When Matt Wszolek was a sales and marketing executive with the Chicago Cubs, he wore his emotions on the flagpole in front of his house.

If the University of Illinois flag was flying, it meant the Illini had won their most recent football or basketball game. If it wasn’t, Wszolek was mourning a loss.

Wszolek
Now that flag means a little more to him. It represents not just his alma mater, but also his employer. Wszolek is one of a growing number of sports executives who have taken what they’ve learned in the marketing of professional teams to the college ranks. He spent nearly three years in sales and promotions with the Cubs before becoming associate director of development and corporate partnerships in the Illini’s satellite office in Chicago.

In that same Chicagoland market, Northwestern employs Mike Polisky as senior associate athletics director for external affairs. Polisky marketed and ran Chicago franchises in the Arena Football League and the American Hockey League before joining the Wildcats as their chief marketer last year.

There are other examples around the country. West Virginia AD Oliver Luck was president of the MLS Houston Dynamo. Steve Patterson, a former NBA executive with the Houston Rockets and Portland Trail Blazers, was hired this summer as the new COO for Arizona State athletics.

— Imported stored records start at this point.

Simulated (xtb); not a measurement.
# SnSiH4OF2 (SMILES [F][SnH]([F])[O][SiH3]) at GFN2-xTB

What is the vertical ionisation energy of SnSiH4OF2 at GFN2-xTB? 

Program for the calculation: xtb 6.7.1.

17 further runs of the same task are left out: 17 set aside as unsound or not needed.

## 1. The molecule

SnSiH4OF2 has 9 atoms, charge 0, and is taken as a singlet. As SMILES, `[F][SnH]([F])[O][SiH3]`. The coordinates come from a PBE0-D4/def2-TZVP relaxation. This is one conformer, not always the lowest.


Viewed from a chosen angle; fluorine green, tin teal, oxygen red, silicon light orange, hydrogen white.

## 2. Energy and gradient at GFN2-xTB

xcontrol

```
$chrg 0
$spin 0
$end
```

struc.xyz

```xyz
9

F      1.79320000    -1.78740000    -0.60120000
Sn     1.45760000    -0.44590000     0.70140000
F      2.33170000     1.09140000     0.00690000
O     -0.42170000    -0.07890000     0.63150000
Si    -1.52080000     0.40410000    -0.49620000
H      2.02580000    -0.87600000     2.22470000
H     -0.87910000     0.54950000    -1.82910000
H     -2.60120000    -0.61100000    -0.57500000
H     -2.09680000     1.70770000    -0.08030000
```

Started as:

“I think what you’re seeing is that a lot of universities are similarly positioned, in terms of facing a lot of competition for the dollars in the marketplace,” said Polisky, an Iowa alum who ran the AFL’s Chicago Rush and the AHL’s Chicago Wolves before going to Northwestern. “You can get into a mode of sitting back and letting things happen or you can get more aggressive and compete. For me, my background was especially appropriate because there are 30-some professional and collegiate teams in the Chicagoland area, there are great cultural and entertainment options — there’s a heck of a lot of competition.”

For Wszolek, he entered the college space at Illinois last year with the perception that marketers were sometimes handcuffed with restrictions. What he found, instead, was “fertile ground.”

“There’s this misnomer that you have all of this bureaucracy, but really, I’m sitting down with companies basically with a blank sheet of paper,” Wszolek said. “You want in-stadium, traditional media, social media, activation that targets the student population, activation aimed at alumni. … There is so much tailoring you can do, and that’s huge in this day and age of customization.”

Unlike most schools that outsource their multimedia and marketing rights — Northwestern partners with Learfield Sports — the Illini handle all of their marketing and sponsorships in-house. That puts Wszolek on the front lines in Chicago against a slew of competitors. But what he learned with the Cubs, who have precious little signage available in Wrigley Field compared with most MLB teams, is to do more with less. That meant developing promotional programs and marketplace activation that originated outside of Wrigley, away from the three-hour baseball game.

Similarly, Wszolek has tried to uncover marketing opportunities at Illinois, where student athletes are off-limits and stadium signage is limited, that might not be traditional in nature.

“Think about what you can do with a sweepstakes winner boarding a basketball team charter to fly to Cancun for a tournament with the team,” he said of a concept he’s trying to implement at Illinois. “There’s huge value there, and there are all kinds of experiential opportunities that you can showcase with the Illinois ‘I’ on them.”